Note: upon rereading, maybe that my memories of work are incorrect and that I may have mixed it with energy. To ease comprehension without learning wrong premices about physics, assume that “work” is more a concept, rather than the scientific term.

Let’s try this approach:

To open a door, or even, to do anything, you need to perform some actions in order to complete a task. A task will require a certain amount of **work**.

The course of action to open a door will require you to expend energy to push the door. In other terms, it requires a certain amount of work to open it. This amount is generally fixed, I mean your door doesn’t randomly become harder or easier to be opened each and every time you do, does it?

Now, to successfully open it, you need to meet the amount of work required to do so. Assuming the door has no locks, you can do it in a lot of way:

– you can traditionally push it by the knob, which will require some force along some distance to be done;

– you can lean against it, the gravitational pull of Earth will generate much more work than needed to open the door, thus slamming the door against the wall and you slamming on the floor flat;

– you can kick it, your body will also produce much more work than needed to push that door open, which will slam hard on the wall.

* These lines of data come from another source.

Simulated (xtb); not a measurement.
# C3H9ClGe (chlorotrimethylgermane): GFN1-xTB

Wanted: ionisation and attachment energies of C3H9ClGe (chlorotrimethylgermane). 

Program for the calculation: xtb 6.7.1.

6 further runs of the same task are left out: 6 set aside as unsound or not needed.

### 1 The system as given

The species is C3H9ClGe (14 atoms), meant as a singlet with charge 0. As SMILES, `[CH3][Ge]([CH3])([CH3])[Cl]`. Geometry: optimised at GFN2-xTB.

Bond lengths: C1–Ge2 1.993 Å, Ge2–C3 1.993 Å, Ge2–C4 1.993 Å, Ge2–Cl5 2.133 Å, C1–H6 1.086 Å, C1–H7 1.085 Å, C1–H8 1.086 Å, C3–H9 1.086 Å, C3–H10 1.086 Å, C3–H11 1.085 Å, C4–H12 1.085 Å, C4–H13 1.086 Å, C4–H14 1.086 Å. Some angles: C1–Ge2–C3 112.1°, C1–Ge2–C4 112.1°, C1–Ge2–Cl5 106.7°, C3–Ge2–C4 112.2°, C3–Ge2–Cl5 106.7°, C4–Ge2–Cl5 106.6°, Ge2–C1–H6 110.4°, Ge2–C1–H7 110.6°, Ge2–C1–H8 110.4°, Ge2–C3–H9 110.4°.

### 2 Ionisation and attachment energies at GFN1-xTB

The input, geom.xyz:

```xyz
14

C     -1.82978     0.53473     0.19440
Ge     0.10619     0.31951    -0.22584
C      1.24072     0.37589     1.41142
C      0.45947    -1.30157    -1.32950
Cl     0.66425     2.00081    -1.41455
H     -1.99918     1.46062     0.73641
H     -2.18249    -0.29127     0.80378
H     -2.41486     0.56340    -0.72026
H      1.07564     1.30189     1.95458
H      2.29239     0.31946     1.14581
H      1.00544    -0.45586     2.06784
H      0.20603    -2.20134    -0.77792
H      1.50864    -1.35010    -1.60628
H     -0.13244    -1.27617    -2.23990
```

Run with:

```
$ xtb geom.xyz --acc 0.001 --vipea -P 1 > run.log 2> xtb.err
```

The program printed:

But, why opening it by pushing near the hinge is harder? Remember, the amount of work to open the door is constant. We’ve stated that, opening the door along the knob requires a fixed amount of force along a fixed distance. The distance is big, since you push the far end of the door all the way to opened, and the force is of some quantity. If you push the near side of the door open, you drastically reduce the amount of distance you have to go, since the radius is now a few inches. But the amount of work needed is still the same to open the door, so to compensate a **shorter** distance, you need a **bigger** force.

Easy example: 20 * 5 = 100. But if suddenly 20 becomes halved, 10, then 5 needs to be doubled, so it becomes 10. 10 * 10 = 100.